In the early days of the iOS-Android war, Steve Jobs told his biographer Walter Isaacson “I’m going to destroy Android, because it’s a stolen product. I’m willing to go thermonuclear war on this.” Everyone immediately anticipated patent claims against the Android OS. I doubt many anticipated claims against Google’s undiversified core business.
ArsTechnica is reporting that Rockstar, the company spawned from an Apple-Microsoft-RIM-Sony alliance which, in 2011, outbid Google for a trove of Nortel and Novell patents, has filed suit against Google:
The complaint against Google involves six patents, all from the same patent “family.” They’re all titled “associative search engine,” and list Richard Skillen and Prescott Livermore as inventors. The patents describe “an advertisment machine which provides advertisements to a user searching for desired information within a data network.”
The oldest patent in the case is US Patent No. 6,098,065, with a filing date of 1997, one year before Google was founded.
If you think that sounds like nearly 95% of Google’s revenue, you’re not alone. This sole patent feels like enough motivation for Google to have won this auction at all costs. Not only did Google not win, it made joke bids. What were they thinking?
Perhaps Google wasn’t thinking. Perhaps it was woefully unprepared for the 2011 auction and lacked a sufficiently clear picture of how valuable the portfolio was — and conversely, how dangerous it would be in other hands. Or perhaps Google decided to brave court battles and ideally set a precedent that crumbles the patent troll house of cards for good. That sounds very, very risky, and doesn’t explain why it bid up to $4.4B in the first place.
It also doesn’t explain why Google paid twelve billion dollars (!!!) for Motorola just one month later. It’s harder than ever to see the Motorola purchase as anything but panic: having lost the Nortel auction, possibly not even realizing what they’d lost until after the fact, Google scrambled for countermeasures. Larry Page practically admitted as much when he announced the deal.
Unfortunately, Motorola’s patents have not proven too useful. Florian Mueller repeatedly predicted this mess, chronicling a number of courtroom dead-ends since the Motorola deal was made. And then there’s the small matter of Motorola continuing to hemorrhage cash. I wonder if Dan Lyons still thinks the deal was a “rope-a-dope”.

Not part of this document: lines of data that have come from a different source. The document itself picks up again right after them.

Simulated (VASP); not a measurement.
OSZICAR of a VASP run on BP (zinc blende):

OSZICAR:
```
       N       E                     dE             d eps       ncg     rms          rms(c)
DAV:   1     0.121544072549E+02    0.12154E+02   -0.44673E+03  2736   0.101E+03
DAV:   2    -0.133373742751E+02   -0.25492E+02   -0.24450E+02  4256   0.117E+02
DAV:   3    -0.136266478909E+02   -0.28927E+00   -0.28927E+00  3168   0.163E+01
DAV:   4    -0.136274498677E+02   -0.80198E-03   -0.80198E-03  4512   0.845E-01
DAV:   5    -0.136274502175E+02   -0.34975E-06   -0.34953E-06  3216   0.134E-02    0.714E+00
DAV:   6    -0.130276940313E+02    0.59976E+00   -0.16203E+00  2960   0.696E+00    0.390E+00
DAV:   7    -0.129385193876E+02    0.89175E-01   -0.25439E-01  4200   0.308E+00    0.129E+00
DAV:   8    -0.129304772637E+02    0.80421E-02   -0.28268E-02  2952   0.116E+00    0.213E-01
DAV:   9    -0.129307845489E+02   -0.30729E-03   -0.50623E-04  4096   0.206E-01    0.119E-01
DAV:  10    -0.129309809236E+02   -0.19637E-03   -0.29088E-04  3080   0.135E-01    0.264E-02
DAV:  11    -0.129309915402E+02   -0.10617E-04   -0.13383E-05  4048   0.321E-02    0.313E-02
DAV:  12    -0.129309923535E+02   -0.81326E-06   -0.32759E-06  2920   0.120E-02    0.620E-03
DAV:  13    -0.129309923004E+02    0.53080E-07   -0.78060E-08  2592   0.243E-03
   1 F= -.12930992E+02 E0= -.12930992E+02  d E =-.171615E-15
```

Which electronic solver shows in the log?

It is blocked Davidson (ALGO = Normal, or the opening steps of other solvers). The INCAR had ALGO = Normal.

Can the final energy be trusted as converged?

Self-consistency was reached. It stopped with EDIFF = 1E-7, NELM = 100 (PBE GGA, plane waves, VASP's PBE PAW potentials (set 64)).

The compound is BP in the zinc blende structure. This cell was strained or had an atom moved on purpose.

I’ve said this multiple times in the past, and I’ll say it again: I don’t like this game. Rockstar looks, smells, and now acts like countless NPE’s that have done more harm than good — namely Lodsys, which has been aggressively harassing Apple’s own ecosystem. It’s extremely disappointing to see Apple facilitate this kind of behavior. At the same time, the missed Nortel auction and dubious Motorola purchase look as awful a strategic blunder as ever for Google. They kept their head in the sand for too long.